Next adding the various powers of $A$ with the coefficients of characteristic polynomial (note that one uses the identity matrix in place of the constants) one gets

$$\begin{array}{cccc}\hfill -{A}^{3}\hfill & \hfill -{A}^{2}\hfill & \hfill 6A\hfill & \hfill 7I\hfill \\ & & & \\ \hfill -\left[\begin{array}{ccc}\hfill 9& \hfill 11& \hfill 13\\ \hfill -1& \hfill -10& \hfill 8\\ \hfill 5& \hfill 6& \hfill 3\end{array}\right]\hfill & \hfill -\left[\begin{array}{ccc}\hfill 4& \hfill 1& \hfill 5\\ \hfill 1& \hfill 5& \hfill -2\\ \hfill 1& \hfill 0& \hfill 4\end{array}\right]\hfill & \hfill +6\left[\begin{array}{ccc}\hfill 1& \hfill 2& \hfill 3\\ \hfill 0& \hfill -2& \hfill 1\\ \hfill 1& \hfill 1& \hfill 0\end{array}\right]\hfill & \hfill +7\left[\begin{array}{ccc}\hfill 1& \hfill 0& \hfill 0\\ \hfill 0& \hfill 1& \hfill 0\\ \hfill 0& \hfill 0& \hfill 1\end{array}\right]\hfill \end{array}$$ |

$$=\left[\begin{array}{ccc}\hfill 0& \hfill 0& \hfill 0\\ \hfill 0& \hfill 0& \hfill 0\\ \hfill 0& \hfill 0& \hfill 0\end{array}\right]$$ |

Zero! One gets zero. This seemingly miraculous answer is not a coincidence. Indeed one gets zero regardless of what matrix one starts with. I encourage you to try this with a few examples of your own.
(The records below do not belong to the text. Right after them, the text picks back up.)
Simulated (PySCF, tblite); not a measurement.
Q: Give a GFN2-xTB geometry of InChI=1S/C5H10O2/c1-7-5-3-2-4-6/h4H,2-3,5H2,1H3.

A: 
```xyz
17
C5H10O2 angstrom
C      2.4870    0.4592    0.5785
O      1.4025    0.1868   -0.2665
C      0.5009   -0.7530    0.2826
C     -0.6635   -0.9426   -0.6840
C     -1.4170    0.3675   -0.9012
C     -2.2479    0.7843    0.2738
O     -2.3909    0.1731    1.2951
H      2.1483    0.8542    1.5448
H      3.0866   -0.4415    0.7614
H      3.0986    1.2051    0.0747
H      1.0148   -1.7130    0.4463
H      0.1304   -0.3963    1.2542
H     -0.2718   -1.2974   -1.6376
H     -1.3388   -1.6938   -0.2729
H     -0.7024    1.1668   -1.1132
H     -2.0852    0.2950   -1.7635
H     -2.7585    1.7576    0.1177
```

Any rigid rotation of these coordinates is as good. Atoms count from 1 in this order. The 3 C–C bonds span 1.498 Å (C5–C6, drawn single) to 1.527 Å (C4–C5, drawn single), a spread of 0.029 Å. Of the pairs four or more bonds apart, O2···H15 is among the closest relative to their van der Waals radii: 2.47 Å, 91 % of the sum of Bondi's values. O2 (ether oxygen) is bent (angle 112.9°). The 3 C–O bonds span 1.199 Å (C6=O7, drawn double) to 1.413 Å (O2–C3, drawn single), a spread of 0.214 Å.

###### Theorem 1 (Cayley-Hamilton).

Let $A$ be an $n\mathrm{\times}n$ matrix, and let ${p}_{A}\mathit{}\mathrm{(}t\mathrm{)}\mathrm{=}\mathrm{det}\mathit{}\mathrm{(}A\mathrm{-}t\mathit{}I\mathrm{)}$ be the corresponding characteristic polynomial. Then, ${p}_{A}\mathit{}\mathrm{(}A\mathrm{)}\mathrm{=}\mathrm{0}$.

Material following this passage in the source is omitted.